You make some good points Eric, Dimensions does capture a lot more gold articles than Scopus, being less selective, and the jump in closed access will definitely moderate as embargo periods elapse. However, we have snapshots of the historic Scopus data behind the STM OA dashboard and 2023 didn’t show the same ‘hockey stick’ pattern for Closed access articles that we now see in 2024.

From 2022-23, Closed access article volumes grew by 98,723, or just over 5%, as reported in last year’s dashboard. From 2023-24, Closed access articles volumes grew by 255,576, or nearly 14%, as reported in the current dashboard. See my (crude) side-by-side comparison here for a visual: https://ibb.co/t17xwXG. There’s definitely more to this than embargo periods.

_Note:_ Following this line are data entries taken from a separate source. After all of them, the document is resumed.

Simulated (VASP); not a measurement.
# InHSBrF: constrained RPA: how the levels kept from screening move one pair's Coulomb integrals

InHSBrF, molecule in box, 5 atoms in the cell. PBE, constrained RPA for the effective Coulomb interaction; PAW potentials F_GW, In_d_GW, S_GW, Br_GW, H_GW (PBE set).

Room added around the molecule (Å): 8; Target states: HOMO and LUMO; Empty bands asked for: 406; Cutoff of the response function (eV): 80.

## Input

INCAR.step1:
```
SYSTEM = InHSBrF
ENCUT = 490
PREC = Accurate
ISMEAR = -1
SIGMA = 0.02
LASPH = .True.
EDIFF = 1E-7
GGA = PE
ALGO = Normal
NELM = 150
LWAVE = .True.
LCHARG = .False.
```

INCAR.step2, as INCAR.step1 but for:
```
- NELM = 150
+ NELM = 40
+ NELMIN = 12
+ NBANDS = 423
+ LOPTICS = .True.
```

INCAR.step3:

And let’s not lose sight of the fundamental point here, which is that no matter how you define Gold OA, and no matter which journals you do and don’t count as OA titles, there is no data set right now that shows toll-access publishing to be going away, or even declining. The question at issue is whether we’re seeing evidence for an incipient global shift to OA publishing, and right now we aren’t — despite the dominant rhetoric.

Thanks Rob. I guess I don’t understand – the right-hand graph you included doesn’t show 2023?

What did 2023 Closed access look like in September 2024, and what does it look like now in late 2025? I predict 2023 showed a spike in 2024, which has now come down in 2025 once embargoes are over.

Sorry Eric, that’s a labelling error on my part – a corrected version with the right years is here: https://ibb.co/twWMktgz. You’re right that there was a spike in 2023 which has now come down, but 2024 shows a much bigger spike, which I don’t think will come down to the same extent.

Scopus data (used in the STM OA uptake analysis) shows about 2.1 million “subscription-only” publications in 2024—up from 1.85 million in 2023. That’s a jump of more than 10%. But based on my own checks, a significant portion of these are almost certainly misclassified.
I randomly sampled 91 Scopus-listed subscription-only publications from 2024 (I randomized DOIs with the help of OpenAlex sampling function: https://docs.openalex.org/how-to-use-the-api/get-lists-of-entities/sample-entity-lists). Seven of them (7.6%) were actually open at the DOI landing page: 1 hybrid OA, 5 bronze/free-to-read, and 1 with a manuscript version available. Even if the real misclassification rate were only around 5%, that would still mean roughly 100,000 articles per year incorrectly counted as subscription-only.
During OA monitoring at Stockholm University I see the same pattern: Unpaywall regularly misses correct OA status, and this flawed metadata is then propagated to Scopus, Web of Science, and Dimensions (which all use Unpaywall data for OA monitoring). The result is systematic under-counting of OA, especially hybrid OA.
The reliance solely on Unpaywall data can cause weird errors: the Elsevier-owned Scopus database sometimes marks Elsevier’s own hybrid OA articles as closed. For instance: https://doi.org/10.1016/j.cej.2024.156258 and https://doi.org/10.1016/j.cej.2024.157824 . The Chemical Engineering Journal, where these articles appeared, is also one of the major contributors to the rise in “subscription-only” output from 2023 to 2024.
Misclassification at this scale might matter: the year to year OA trends might be off, especially if the OA misclassification error is not constant in time.

I’ve seen similar things, hybrid journals labeled as fully OA for example, and don’t get me started on meeting abstracts tagged as research articles. I’m not sure if Unpaywall is to blame or the poor quality of publisher metadata that is being used to feed into Unpaywall’s classifications though.

Naturally this is a complex problem, and I really don’t want to blame Unpaywall. They are running a great service, which is especially useful in finding free/open versions of scholarly literature. The problem is that apparently all the major commercial providers are using Unpaywall as a source for their OA metadata. So basically, all analysis about OA which is based on data from Scopus/Web of Science/Dimensions will likely have the same errors inherited from Unpaywall. Of course, metadata quality can be one reason, but I have seen cases (like the examples above from the Chemical Engineering Journal) where the metadata is correct in Crossref (https://api.crossref.org/works?filter=doi:10.1016/j.cej.2024.156258&select=DOI,license), but it is still incorrect in Unpaywall, which is then just copied to the other databases like Scopus. And this is especially disturbing because presumably it was Elsevier who deposited the correct OA metadata in Crossref, but then it cannot be retrieved by their own service.